Can the Mean Value Theorem Determine Instantaneous Acceleration?

[Asphyxiated]

Homework Statement

At 2:00PM a car's speedometer reads 50km/h. At 2:10PM it reads 65km/h. Show that at some time between 2:00 and 2:10 the acceleration is exactly 90km/h^2.

Homework Equations

Mean Value Theorem

If f is continuous on [a,b] and f is differentiable on (a,b) then there exists an x value, c, in (a,b) so that:

f'(c) = \frac {f(b)-f(a)}{b-a}

Rolle's Theorem

If f is continuous on [a,b] and f is differentiable on (a,b) and f(a)=f(b) then there is an x value, c, in (a,b) where f'(c)=0

The Attempt at a Solution

So i am fairly certain that we are suppose to use the MVT here for this problem but I am not really sure where to go. I wrote down Rolle's Theorem just because it is the other theorem we are using in this section.
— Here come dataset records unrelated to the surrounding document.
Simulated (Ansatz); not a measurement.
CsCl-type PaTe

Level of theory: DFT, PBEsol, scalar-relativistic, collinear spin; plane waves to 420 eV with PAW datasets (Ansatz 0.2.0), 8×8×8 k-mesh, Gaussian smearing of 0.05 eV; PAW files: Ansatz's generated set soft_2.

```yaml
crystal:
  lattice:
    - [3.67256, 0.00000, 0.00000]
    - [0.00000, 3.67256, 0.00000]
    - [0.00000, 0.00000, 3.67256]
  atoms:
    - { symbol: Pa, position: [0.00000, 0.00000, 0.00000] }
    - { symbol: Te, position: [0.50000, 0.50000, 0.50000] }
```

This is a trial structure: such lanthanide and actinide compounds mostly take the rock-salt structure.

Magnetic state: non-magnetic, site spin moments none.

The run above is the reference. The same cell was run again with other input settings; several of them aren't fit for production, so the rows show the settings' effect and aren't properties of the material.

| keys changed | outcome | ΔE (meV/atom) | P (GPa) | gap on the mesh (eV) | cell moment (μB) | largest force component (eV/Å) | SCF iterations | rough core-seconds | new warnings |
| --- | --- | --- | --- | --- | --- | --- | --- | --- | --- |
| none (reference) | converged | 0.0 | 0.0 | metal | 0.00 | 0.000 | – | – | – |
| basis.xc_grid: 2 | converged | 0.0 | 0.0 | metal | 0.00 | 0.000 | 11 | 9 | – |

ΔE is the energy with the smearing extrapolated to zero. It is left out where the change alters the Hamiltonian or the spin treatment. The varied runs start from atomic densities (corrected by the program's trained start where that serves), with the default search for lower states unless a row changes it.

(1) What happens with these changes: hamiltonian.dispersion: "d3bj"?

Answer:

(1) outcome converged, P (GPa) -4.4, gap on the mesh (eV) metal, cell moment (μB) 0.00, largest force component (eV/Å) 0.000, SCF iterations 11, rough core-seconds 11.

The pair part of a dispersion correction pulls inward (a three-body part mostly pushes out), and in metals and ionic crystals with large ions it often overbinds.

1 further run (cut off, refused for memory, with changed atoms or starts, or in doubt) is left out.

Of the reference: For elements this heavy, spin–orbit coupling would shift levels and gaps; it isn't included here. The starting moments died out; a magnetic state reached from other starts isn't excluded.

To start I stated that x will be minutes after 2:00PM and y will be the velocity measured in km/h so at x = 0, y = 50 and when x = 10, y = 65 so using MVT:

f'(c)= \frac {65-50}{10-0} = \frac {15}{10}

but I am not sure where that gets me... is that the correct way to go about it or any I doing it wrong?

thanks!

 

[Sniperman724]

The (15/10) that you got means that on the graph of the velocity of the car, on at least one point, the derivative of that function will equal (15/10 m/s^2)
http://en.wikipedia.org/wiki/Mean_value_theorem

I hope that helped

 

[Asphyxiated]

Well I just realized that if i set x to hours instead of minutes and use x = 1/6 y = 65km/h

using MVT

f'(c) = \frac {65-50}{\frac{1}{6}-0} = \frac {15}{\frac{1}{6}} = 15*6=90 \frac{km}{h^{2}}

so its pretty simple, using the right units, lol.